Semper Gumby

Driving up to Massachusetts to meet the rest of the Niswarth gang, my mother and I were met with several unforeseen complications. First, thirty minutes into our nine-hour drive, I realized I forgot my malaria pills on my desk at home. Whoops! This meant turning around and essentially starting over. Second, while on the highway in Connecticut, we were rear ended by another car. Thankfully no one was hurt and everything is okay! It seems that even when you have a plan or when everything seems to be going accordingly to plan things can come up which can derail you, shake you up, and get you off track.  

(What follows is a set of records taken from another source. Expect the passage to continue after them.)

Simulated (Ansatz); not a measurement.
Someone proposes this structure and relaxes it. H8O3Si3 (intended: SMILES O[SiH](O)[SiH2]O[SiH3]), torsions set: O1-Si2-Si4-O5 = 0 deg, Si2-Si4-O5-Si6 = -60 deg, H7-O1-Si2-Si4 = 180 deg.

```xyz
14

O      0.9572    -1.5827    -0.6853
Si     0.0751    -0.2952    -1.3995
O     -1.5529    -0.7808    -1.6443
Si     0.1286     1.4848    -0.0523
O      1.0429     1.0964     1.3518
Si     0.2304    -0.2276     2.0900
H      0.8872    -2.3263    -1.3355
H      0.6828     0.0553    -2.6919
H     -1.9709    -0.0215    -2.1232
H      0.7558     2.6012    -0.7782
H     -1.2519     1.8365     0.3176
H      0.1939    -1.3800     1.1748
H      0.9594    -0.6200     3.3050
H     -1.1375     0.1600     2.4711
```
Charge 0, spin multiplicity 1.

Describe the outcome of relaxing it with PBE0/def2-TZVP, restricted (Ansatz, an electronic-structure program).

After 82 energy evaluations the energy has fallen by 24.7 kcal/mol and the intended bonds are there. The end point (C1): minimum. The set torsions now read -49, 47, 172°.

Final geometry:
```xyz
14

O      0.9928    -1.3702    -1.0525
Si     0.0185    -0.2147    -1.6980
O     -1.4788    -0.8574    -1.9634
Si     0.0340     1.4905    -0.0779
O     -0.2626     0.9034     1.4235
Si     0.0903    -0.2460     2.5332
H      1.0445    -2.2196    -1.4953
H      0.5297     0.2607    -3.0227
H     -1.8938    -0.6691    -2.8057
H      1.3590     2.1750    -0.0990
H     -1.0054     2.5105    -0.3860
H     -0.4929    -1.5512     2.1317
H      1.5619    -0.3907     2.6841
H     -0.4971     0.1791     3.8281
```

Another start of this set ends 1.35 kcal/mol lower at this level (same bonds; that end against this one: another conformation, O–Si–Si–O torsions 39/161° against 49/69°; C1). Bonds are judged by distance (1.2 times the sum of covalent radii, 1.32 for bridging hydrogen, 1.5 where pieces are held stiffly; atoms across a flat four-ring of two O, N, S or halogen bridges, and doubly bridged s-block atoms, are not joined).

            These incidents make me think of certain aspects of Gandhi’s autobiography which I read this past week in preparation for the trip. When we think about Gandhi, his life seems extraordinary. He did an inordinate amount of good work for India and beyond. But in coming up with his plan for satyagraha, active nonviolent resistance, he also met a number of obstacles and challenges. Inevitably, complications arose threatening Gandhi’s plans. However, Gandhi faced the challenges and dealt with  complications. He didn’t give up. He was able regroup and move on. We often think of Gandhi as larger than life but inconvenient things happened to Gandhi too. Upon completing his schooling in England, he was unable to find work as a barrister in India. He had to accept a job in South Africa instead.  There, Gandhi also worked as a social organizer campaigning for Indian rights in South Africa and became engaged in deep studies of religions. His work in South Africa gave him the experience and insight he needed to eventually develop satyagraha and unite the Indians. His work with religion gave him a direction in which to point his efforts to: “What I want to achieve,- what I have been striving and pining to achieve these thirty years,- is self realization, to see God face to face, to attain Moksha... All that I do by way of speaking and writing, and all my ventures in the political field, are directed to this same end”. Ultimately, the challenges Gandhi faced and how he dealt with them contributed to his great work in India.


As I think about boarding the plane at Logan Airport tomorrow I also realize that our trip to India is bound to have a good amount of complications and challenges. However, we should follow Gandhi’s example. As Mr. Mundra says, we just need to “go with the flow”. When things come up, we will figure it out. When I realized my malaria pills were at home we turned around and got them. When we were rear ended, we pulled over to the side of the road. I am confident that we will be able to recover and benefit from any complications we might have. As the saying goes, “flexible people never get bent out of shape”. In a day the Niswarth gang will be headed to India, or at least that’s the plan.